Intuitive vs Nonintuitive decision making

This blog post summarizes Simmons and Nelson’ study about how people incorporate constraining/contradicting information into their initial intuitive thought when asked to make a decision. It was written in the context of the Intro to Cognitive Science class.

Intuitive Confidence: Choosing Between Intuitive and Nonintuitive Alternatives

Authors: Joseph P. Simmons (Princeton University), Leif D. Nelson (New York University)


People seem to favor intuitive options rather than equally or more valid nonintuitive options when taking decisions. This paper intends to explain how people weigh intuitive answers and nonintuitive alternatives that might oppose their initial intuition.

It has been shown that people often prefer to follow their intuition even when conflicting with other available information, leading to judgment biases. Simmons and Nelson review the relevant related phenomena such as transparency illusions, beliefs in explicitly false statements and other biases appearing at different levels of human cognition. It seems plausible that two distinct systems are competing, the first one being responsible for fast, effortless, heuristics and knowledge based decisions whereas the second system - much slower and resource-demanding - attempts to correct the initial judgment using available cues, rules and reasoning.

Some theories indicate that cognitive lazyness could prevent System 2 from kicking in and contributing to the decision. Others state that the sequential nature of the judgment process advantages the primity of the intuitive thought as System 2 has to falsify System 1’s conclusions persuasively. This phenomena is commonly refered to as anchoring and adjustment.

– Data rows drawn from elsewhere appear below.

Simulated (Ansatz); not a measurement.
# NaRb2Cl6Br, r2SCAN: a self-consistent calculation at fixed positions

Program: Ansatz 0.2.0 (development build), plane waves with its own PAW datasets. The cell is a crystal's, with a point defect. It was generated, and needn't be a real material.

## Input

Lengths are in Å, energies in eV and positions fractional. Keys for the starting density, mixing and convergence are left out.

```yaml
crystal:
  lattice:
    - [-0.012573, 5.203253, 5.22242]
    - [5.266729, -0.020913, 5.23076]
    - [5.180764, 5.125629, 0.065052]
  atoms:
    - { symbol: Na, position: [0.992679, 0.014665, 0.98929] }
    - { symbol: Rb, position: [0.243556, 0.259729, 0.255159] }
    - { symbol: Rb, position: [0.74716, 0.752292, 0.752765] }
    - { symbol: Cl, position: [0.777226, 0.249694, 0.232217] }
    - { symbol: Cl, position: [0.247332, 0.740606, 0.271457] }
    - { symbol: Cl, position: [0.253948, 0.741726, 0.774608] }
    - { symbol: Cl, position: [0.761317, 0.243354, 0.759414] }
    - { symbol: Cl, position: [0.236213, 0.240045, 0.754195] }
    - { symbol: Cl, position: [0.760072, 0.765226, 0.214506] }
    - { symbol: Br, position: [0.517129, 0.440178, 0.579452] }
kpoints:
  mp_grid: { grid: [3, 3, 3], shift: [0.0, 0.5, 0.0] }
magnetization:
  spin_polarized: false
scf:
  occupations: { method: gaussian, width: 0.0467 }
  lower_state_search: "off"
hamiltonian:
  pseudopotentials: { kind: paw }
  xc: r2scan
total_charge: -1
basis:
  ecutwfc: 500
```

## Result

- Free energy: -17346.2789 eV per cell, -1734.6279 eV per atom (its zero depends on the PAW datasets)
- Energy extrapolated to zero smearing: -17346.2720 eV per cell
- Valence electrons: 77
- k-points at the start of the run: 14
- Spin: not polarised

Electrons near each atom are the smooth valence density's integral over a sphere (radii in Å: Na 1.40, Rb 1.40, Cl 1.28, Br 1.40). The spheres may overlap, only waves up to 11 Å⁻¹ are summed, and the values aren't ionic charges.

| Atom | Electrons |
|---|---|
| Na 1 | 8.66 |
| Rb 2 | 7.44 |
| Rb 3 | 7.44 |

However, such models can’t extensively explain the observed proportion of intuitive biases among motivated reasoners who fully process contradictory information. Simmons and Nelson propose a so-call dual-process model that supposedly explains the observed phenomena and makes relevant predictions.

Simmon and Nelson’s model

The authors’s model relies on four hypotheses:

1) Intuitions are chosen more often because people hold them with high Confidence

2) The magnitude of an opposing piece of information matters for invalidating intuition.

3) People who are more confident about their intuition will follow them more often

4) People who betray their intuition are less confident with their final choice.

These rather natural hypotheses are then evaluated by the authors using predition of sporting events as a field case as it provides the experiment with the required variability of inputs magnitude and intuitive confidence.

The example of the football bookmaker point spread concept is demonstrated, attempting to explain how most people handle this question. In this case, the initial intuition will answer the question which team will win and the point spread serves as the constraining information where further reasoning should be involved. All four hypotheses can be nicely instantiated against this scenario and evaluated against historical data.

The following bullets summarize the result of Simmon and Nelson’s studies regarding the point spread example:


The main finding of this article seems to be that confidence in intuition is the most important factor influencing intuitive versus nonintuitive decisions. Countermeasures are proposed such as artificially altering one’s confidence against their own intuition. Another possible explanation is that people tend to answer a relaxed version of a question (in this case, who will win instead of who will beat the point spread), or sometimes even a different question (which team do you prefer).